Susan Reff: Yeah. I mean, when I was a public defender, there were days when I would have more than one trial a day. Yeah. I mean, that doesn’t happen in family law.

Tracy Hightower-Henne: Yeah. And, you know, the Constitution gives you the right to an attorney when you can’t afford one. And it’s so it’s so important that you get a real lawyer, right? Not a pretender.

Susan Reff: Right.

Tracy Hightower-Henne: Okay. Yeah. Citizen arrest.

Susan Reff: Oh, my gosh.

Tracy Hightower-Henne: I don’t really like.

Susan Reff: So not a lot of people know there’s, like, laws on citizens arrests in Nebraska. Citizens are not allowed to detain other people for the purposes of an arrest.

Tracy Hightower-Henne: Because then they’ll be arrested for assault.

Susan Reff: Kidnapping? I don’t know. I mean something. Yeah, Yeah. But I think in other states, citizen’s arrest is an actual thing.

Tracy Hightower-Henne: Okay, interesting. I was going to make some joke about, like, handcuffs. Like what happens if you handcuff someone? It depends. It depends in the bedroom.

Susan Reff: Did they want to be handcuffed or consent? Are they playing like.

Tracy Hightower-Henne: Does a citizen’s arrest always include handcuffs? All right. But I tried to stop myself. And then.

Susan Reff: Yeah, what if somebody just ran around like screaming citizen arrest, citizen arrest, like, Yeah.

Tracy Hightower-Henne: I mean, there’s so many of those things happen in movies, and then people get so confused, like, Can I do that? Yeah, well, what’s the what’s the okay, this is not the same at all, but the movie Purge.

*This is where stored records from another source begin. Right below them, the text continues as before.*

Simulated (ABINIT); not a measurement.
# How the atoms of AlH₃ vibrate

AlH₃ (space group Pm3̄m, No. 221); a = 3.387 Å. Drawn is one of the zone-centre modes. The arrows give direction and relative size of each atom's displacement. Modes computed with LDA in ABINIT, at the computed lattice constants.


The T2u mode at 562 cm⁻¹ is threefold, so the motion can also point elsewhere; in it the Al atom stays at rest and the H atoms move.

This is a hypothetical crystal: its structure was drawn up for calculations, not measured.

Susan Reff: Oh, I heard about. I haven’t seen it. I’ve heard about it.

Tracy Hightower-Henne: We spoke about Purge on our last episode, so.

Susan Reff: Oh, yeah, the word purge.

Tracy Hightower-Henne: Isn’t that the. The movie where you get to, like, do whatever you want overnight or one hour of the night?

Susan Reff: I thought it was 24 hours or something because it was I haven’t seen it, but it was enough time where you could do some substantial damage. I think someone or.

Tracy Hightower-Henne: Something you don’t get.

Susan Reff: You get trouble, right?

Tracy Hightower-Henne: Which has nothing to do with citizen’s arrest, I don’t think. No, I don’t know. I thought about it. So movie not doing whatever I want.

Susan Reff: What would you do if you weren’t going to get arrested?

Tracy Hightower-Henne: There’s a couple of people that I would punch and maybe like, break out their car window or something. Ooh.

Susan Reff: I would go to the all you can eat ice cream place.

Tracy Hightower-Henne: And get all the gummy bears. I would get.

Susan Reff: The biggest thing.

Tracy Hightower-Henne: This is what you would do.

Susan Reff: Why not? I don’t.

Tracy Hightower-Henne: Like Gosh. And then I sound so violent.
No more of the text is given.